Jul 16, 2007

Bhopal and The Khilafat Movement


By 1910, “Little Hamid” had enrolled in the famous Muslim University at Aligarh; this represented an historic step for the Bhopal royal family, as he was the first of its members to be given a formal university education. He made his mark as an outstanding sportsman, a capable student and a natural leader of men. Soon, the short, stocky but handsome prince gathered around him a group of young Aligarh students who were academically high achievers and politically aware.



At Aligarh, a deeply emotional but vaguely focused solidarity with Turkish people absorbed the Muslim student body. At the time, Turkey was seen as an enemy by Britain and ended up opposing the allies in the First World War. Eventually, the Ottoman Emperor was vilified and deposed which led to the rise of the Khilafat movement among the Muslims of India. This movement calling for restoration of Ottoman sultanate, was a much anti British as it was based on nostalgia for the glory that the Indian Muslim had lost with the fall of the Moghul Empire. A similar fate was now being dealt to the magnificent Ottoman Empire. Therefore, decadent or otherwise, a surge of sympathy and support welled up among the Muslims of India in favor of the Turkish Emperor. Hamid and his Aligarh became deeply embroiled in the Khilafat movement whose leaders, Maulana Mohammad Ali, and his brother, Shaukat Ali, were frequent visitors to Bhopal as the young prince’s guests. Even the Begum felt sympathetic towards the Khilafat movement, partly because her favorite son had espoused their cause and partly out of a spiritual commitment to pan-Islamism and because of her memories of the affectionate treatment that the Turks had accorded to her during to Turkey.

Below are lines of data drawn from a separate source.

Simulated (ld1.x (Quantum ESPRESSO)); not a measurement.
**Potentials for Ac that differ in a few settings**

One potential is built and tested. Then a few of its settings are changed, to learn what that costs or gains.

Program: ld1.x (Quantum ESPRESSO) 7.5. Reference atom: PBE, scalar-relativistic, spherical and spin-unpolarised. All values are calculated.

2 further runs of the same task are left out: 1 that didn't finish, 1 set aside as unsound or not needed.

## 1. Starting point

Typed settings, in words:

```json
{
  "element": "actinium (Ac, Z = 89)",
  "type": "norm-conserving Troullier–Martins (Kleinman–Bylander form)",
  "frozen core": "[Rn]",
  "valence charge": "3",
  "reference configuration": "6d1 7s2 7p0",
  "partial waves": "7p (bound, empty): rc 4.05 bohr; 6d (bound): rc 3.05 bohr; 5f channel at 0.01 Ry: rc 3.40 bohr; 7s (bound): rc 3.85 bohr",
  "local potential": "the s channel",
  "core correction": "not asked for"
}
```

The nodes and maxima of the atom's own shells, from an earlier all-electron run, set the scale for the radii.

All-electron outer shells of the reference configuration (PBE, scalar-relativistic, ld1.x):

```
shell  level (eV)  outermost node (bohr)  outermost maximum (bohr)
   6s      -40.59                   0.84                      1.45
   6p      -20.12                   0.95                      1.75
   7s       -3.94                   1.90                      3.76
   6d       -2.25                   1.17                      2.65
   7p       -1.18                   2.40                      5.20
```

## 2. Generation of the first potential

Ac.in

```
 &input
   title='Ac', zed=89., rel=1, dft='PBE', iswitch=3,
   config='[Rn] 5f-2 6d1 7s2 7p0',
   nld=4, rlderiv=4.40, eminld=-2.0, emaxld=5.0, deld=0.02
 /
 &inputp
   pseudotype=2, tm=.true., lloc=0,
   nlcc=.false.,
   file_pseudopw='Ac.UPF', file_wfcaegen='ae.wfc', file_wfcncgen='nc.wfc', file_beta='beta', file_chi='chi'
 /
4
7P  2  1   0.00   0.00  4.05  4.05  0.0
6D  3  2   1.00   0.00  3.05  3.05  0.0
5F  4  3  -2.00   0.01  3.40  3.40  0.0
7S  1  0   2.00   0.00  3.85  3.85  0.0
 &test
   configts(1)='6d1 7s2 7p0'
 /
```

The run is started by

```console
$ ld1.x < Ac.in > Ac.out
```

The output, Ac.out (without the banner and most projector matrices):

Delicate warnings were conveyed by British officials to the Begum about the company that Hamid kept and about his political inclinations, but the Begum could no wrong in her youngest son and was almost as much under his spell as Shajehan had been under Siddiq Hassan’s. She paid little heed to these warnings, but reaffirmed her loyal support for the British imperial power by providing troops, cavalry and guns from Bhopal to the allied war efforts, on condition that they would not be used in the Turkish theatre of operations. The Bhopal military contingent fought with the allies in France and Mesopotamia. In fact the heir apparent accompanied the troops as far as Aden where he fell ill and had to be evacuated home. The Begum also raised 330,000 pounds, as a contribution from Bhopal to the Allied war efforts.


By the time Hamid graduated from Aligarh in 1915, the war was at its height and the Khilafat Movement in full swing. The Congress Party under Gandhi and Nehru was engaged in galvanizing educated Indians into supporting the independence movement while Mohammad Ali Jinnah was beginning to channel Indian Muslims in a similar direction.